ENEE 350H - Fall 2004

Homework 2

(Due in Class on Thursday, September 23th)

Q. 1 Match the features in the left column with the abstraction level from the right column whose
language may contain that feature.

FOR loops Instruction set architecture
Machine instruction names written in text Digital logic level
SPARC machine code High­level language level
Boolean expressions Assembly language level
Direct execution Micro­architecture


Q. 2 Answer true or false:
(a) The hardware for a superscalar architecture is more complex than for a VLIW.
(b) Interpretation results in faster execution than translation.
(c) Concurrency between processes is a feature provided at the ISA level.
(d) Moore's law states that the speed of semiconductor circuits roughly doubles every eighteen
months.
(e) Microprogramming is a more flexible and modular way of deriving control hardware than direct execution.
(f) Arrays processors are useful in the same application domains as vector processors.
(g) Message passing multiprocessors are almost always built on top of distributed memory hardware.
(h) Bypassing is a method to reduce the stalls due to control hazards in pipelined processors.

 

Q. 3 A pipelined superscalar computer that issues up to 2 instructions per cycle has a 800Mhz
clock speed. Dependences and resource conflicts, however, prevent maximum­rate issue: on average
only 1.2 instructions are issued per cycle. How long will it take a program with 3 billion instructions
to execute if the operating system allocates 30% of the CPU's time to the program?

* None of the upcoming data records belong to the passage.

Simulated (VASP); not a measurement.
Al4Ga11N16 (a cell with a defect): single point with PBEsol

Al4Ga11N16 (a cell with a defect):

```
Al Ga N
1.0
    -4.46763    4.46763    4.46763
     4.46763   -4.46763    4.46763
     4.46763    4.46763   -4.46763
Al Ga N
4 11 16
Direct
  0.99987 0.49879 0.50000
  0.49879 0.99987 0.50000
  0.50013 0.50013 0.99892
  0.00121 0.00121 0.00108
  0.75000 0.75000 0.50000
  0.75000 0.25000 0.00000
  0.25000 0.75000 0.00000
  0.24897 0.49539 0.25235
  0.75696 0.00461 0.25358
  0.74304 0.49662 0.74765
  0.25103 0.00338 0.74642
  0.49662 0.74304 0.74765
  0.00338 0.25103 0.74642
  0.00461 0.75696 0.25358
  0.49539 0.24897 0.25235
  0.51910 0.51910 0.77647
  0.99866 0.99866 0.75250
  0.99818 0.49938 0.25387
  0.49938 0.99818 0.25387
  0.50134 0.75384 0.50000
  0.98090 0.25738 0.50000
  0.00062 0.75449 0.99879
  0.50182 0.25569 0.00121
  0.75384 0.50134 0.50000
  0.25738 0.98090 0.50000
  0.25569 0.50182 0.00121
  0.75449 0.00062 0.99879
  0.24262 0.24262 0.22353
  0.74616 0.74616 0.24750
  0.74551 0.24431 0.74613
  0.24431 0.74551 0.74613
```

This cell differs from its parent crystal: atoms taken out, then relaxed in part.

Q. 4 A 5­stage single pipeline computer resolves the direction and target of a conditional branch
instruction at the end of its third pipeline stage. How many instruction issue opportunities are lost
on a branch mis-predict? 

 

Q. 5.  Suppose you have a non-pipelined DLX computer where every instruction takes five cycles to execute.  You run the following program on the machine where the initial values of R2 and R3 are 0 and 40 respectively.

_loop:  LW            R1, 0(R3)             
            SUBI        R3, R3, 4              
            ADD         R2, R2, R3           
            BNEZ       R3, _loop        

a.  What does this program fragment do? (1-2 sentences)

b.  How many iterations does this loop execute before it exits?  An iteration is defined as executing all the instructions in the loop once.

c.  How many cycles will it take to execute the code fragment on this non-pipelined machine?

For parts d. to f. suppose this machine is pipelined into five stages (Fetch, Decode, Execute, Memory, and Writeback).  Each stage takes one cycle to complete.  The machine has no bypass paths and hence all data hazards are resolved by stalling.  In addition, the machine has no branch prediction and hence all control hazards are also resolved by stalling.  Branch conditions are evaluated when the branch instruction reaches the execute stage.

d.  Show how many cycles each instruction must stall because it has a hazard with some previous instruction by completing the following table.  If an instruction Y is stalled because some earlier instruction X is also stalled then do not count that as a stall for Y.  In the last column write either "data" or "control" for each instruction that stalls, depending on the type of the hazard which caused it to stall.

Instruction Number of stall cycles (max across iterations) Type of hazard (if stall is non-zero)
LW           R1, 0(R3)     
SUBI        R3, R3, 4    
ADD         R2, R2, R3    
BNEZ       R3, _loop    

e. How many cycles does the program fragment take to execute on this pipelined processor?  Take care that not all iterations require an equal number cycles to execute.  The number of cycles for a code fragment on a pipelined processor is defined as the difference between the fetch cycle number of the first instruction after the fragment and the the fetch cycle number of the first instruction in the fragment.

f. What would have been the speedup on a hypothetical ideal pipeline that had no stalls vs. a non-pipelined machine?  What is the actual speedup for the real pipeline with stalls vs a non-pipelined machine?

For parts g. to h.  assume that the machine has resolved all data hazards using data forwarding along bypass paths.  Further suppose a branch predictor that predicts "take the branch" on every branch instruction is added. When the prediction is correct, no stall is needed; but when it is incorrect, instructions in the pipeline along the mis-predicted path are quashed and then the correct subsequent instructions are fetched into the pipeline.

g.  How many cycles does the program take to execute on this improved pipeline?  As before, take care that not all iterations may take an equal number cycles to execute.

h. What is the speedup for this improved real pipeline vs a non-pipelined machine?